Research Tools - Lucas Avelar

Time Sensitive: A blog about historical research and digital tools.

Zotero, Tropy, and Airtable

I never really loved dishwashers. One of the few things that gives me some sense of control over the chaos of life is washing my dishes. I take my time and choose the order, the pace, and the method I will use to get everything clean and dry. I was highly skeptical of Zotero when I first heard about it. And part of me thinks that this is because I like doing my footnotes the same way I like doing my dishes: calmly and one by one. Digital tools focused on research organization like Zotero disrupt my sense of control over the work. Although it is still my job to make sure primary and second sources are organized and effectively stored in database and directory schemas, these tools cut in half the time spent on the dishes of academic work. In this page, I will talk about the effectiveness of Zotero, Tropy, and AirTable as research tools that can improve the historical work of organizing, interpreting, and analyzing sources.

Zotero

I am yet unsure if I can totally incorporate Zotero into my scholarly practice. But the day has come when I finally give it a try. I started exploring Zotero’s interface and understanding its organizational structure. It seems like the software has come a long way to get things prettier and more user friendly since the last time I looked at it myself – probably, a couple years ago. For my exploration, I downloaded some of my PDF files that I keep on Google Drive, the main cloud platform I have been using for work and study for the past ten years. Since I have always been paranoid about file names and organization, I’ve learned to be consistent with how I save my data and historiographical references. This surely put me in an advantageous position with Zotero.

Example of directory structure organization in my Google Drive.

The platform relies on a familiar directory structure: files are organized in a hierarchy of folders that are here called Collections. All the Collections are hosted in the “My Library” main directory. This familiar structure made it easy for me to replicate the organization of my Google Drive files in Zotero. So, as a first try, I created Collections for each of my courses this semester: Digital History, Urban History, and Legal History – which, lucky me, easily translate to larger fields of the discipline.

Zotero’s upper-right corner and the directory structure.
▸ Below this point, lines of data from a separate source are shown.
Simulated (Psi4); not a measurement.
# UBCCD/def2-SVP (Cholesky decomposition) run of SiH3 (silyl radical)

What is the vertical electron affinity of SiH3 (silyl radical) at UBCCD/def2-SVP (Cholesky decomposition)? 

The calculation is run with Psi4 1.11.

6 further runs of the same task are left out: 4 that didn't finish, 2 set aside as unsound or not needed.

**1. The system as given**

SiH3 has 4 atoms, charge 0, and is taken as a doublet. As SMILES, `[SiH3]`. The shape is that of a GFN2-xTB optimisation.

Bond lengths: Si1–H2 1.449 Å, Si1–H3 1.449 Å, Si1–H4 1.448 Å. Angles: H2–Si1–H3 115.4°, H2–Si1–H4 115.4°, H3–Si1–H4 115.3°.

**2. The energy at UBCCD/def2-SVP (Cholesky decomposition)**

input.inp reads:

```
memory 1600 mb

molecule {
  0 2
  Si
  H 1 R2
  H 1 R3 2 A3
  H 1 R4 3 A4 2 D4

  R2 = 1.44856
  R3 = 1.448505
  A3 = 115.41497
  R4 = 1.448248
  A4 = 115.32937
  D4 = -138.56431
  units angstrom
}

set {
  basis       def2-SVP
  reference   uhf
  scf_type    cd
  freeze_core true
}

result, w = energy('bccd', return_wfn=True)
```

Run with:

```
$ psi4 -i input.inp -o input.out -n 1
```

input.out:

I soon noticed that Zotero will automatically enter proper metadata for most PDF files I uploaded to the platform. Those PDFs that were not given an automated metadata were likely downloaded from unreliable online sources (shhh). But the good news is that it was also not hard at all to enter the metadata for those files myself. If anything, the only hard thing was to try to be consistent with dates – you don’t want some of the files to have “02/2015” and others “2015” in the date field. And since each file comes with its own metadata protocol, it is still up to the user to remember to go in and make changes when necessary for the sake of consistency.

Zotero’s metadata for a journal article downloaded from JSTOR.

One of the main things I want to explore more in Zotero is its notes feature. I am used to reading and marking PDFs in Adobe programs while simultaneously taking notes in Word, precisely because I had never encountered a program in which doing both things was easily achievable. I feel it could even improve my focus and my time management skills, which are obviously mandatory weapons to survive graduate school.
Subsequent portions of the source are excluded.